Clinton, as representative of both the U.S. and the U.N., is an extremely important figure in Haiti's immediate future. As he explains today in both the Washington Post and Time, he he has every intention of making rebuilding a long- and not short-term endeavor. Though Clinton was likely far too busy to write either article personally, the policy plans they articulate have serious, concrete repercussions for a nation badly in need of help. From the Post:

I met with U.N. Secretary General Ban Ki-moon on Wednesday and with other key U.N. leaders to discuss Haiti's immediate and long-term needs. [...] This work helps create more jobs, better education, better health care, less deforestation and more clean energy for a nation in desperate need. We made a good beginning, and before the earthquake I believed that Haiti was closer than ever to securing a bright future. Despite this tragedy, I still believe that Haiti can succeed.

From Time:

Once we deal with the immediate crisis, the development plans the world was already pursuing have to be implemented more quickly and on a broader scale. I'm interested in just pressing ahead with it. Haiti isn't doomed. Let's not forget, the damage from the earthquake is largely concentrated in the Port-au-Prince area. That has meant a tragic loss of life, but it also means there are opportunities to rebuild in other parts of the island. So all the development projects, the agriculture, the reforestation, the tourism, the airport that needs to be built in the northern part of Haiti -- everything else should stay on schedule.

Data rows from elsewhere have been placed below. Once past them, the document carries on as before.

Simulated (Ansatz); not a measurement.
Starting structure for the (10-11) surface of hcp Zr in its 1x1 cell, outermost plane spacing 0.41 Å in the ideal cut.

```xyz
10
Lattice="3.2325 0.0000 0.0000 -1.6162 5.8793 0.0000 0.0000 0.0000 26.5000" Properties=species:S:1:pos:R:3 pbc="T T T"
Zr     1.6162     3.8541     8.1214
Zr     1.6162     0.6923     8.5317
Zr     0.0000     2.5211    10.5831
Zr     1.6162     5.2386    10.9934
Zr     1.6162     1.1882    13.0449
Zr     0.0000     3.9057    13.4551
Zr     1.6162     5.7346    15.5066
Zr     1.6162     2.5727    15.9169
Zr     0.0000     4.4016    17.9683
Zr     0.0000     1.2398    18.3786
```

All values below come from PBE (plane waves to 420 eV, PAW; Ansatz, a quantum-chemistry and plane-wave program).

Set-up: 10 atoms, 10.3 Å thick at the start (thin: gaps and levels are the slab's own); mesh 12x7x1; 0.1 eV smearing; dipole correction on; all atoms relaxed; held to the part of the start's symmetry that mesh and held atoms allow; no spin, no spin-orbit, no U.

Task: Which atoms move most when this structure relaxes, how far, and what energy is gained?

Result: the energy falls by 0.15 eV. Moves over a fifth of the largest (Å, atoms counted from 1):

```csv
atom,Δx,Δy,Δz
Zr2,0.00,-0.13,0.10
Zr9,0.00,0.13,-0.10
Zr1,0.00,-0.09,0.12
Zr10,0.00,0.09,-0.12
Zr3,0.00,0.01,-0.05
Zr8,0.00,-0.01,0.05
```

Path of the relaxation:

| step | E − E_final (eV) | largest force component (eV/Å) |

Clinton makes clear that he feels a personal commitment to Haiti he has every intention of honoring. For him, that means acknowledging and addressing the centuries-old historical forces that so weakened Haiti. Representing the U.S. and U.N., Clinton's goals reflect the world's goals in the country. Many people wrote about Haiti today, discussing everything from immigration to divine intent. Opinions matter, but Clinton's reflect action, and action is what Haiti needs.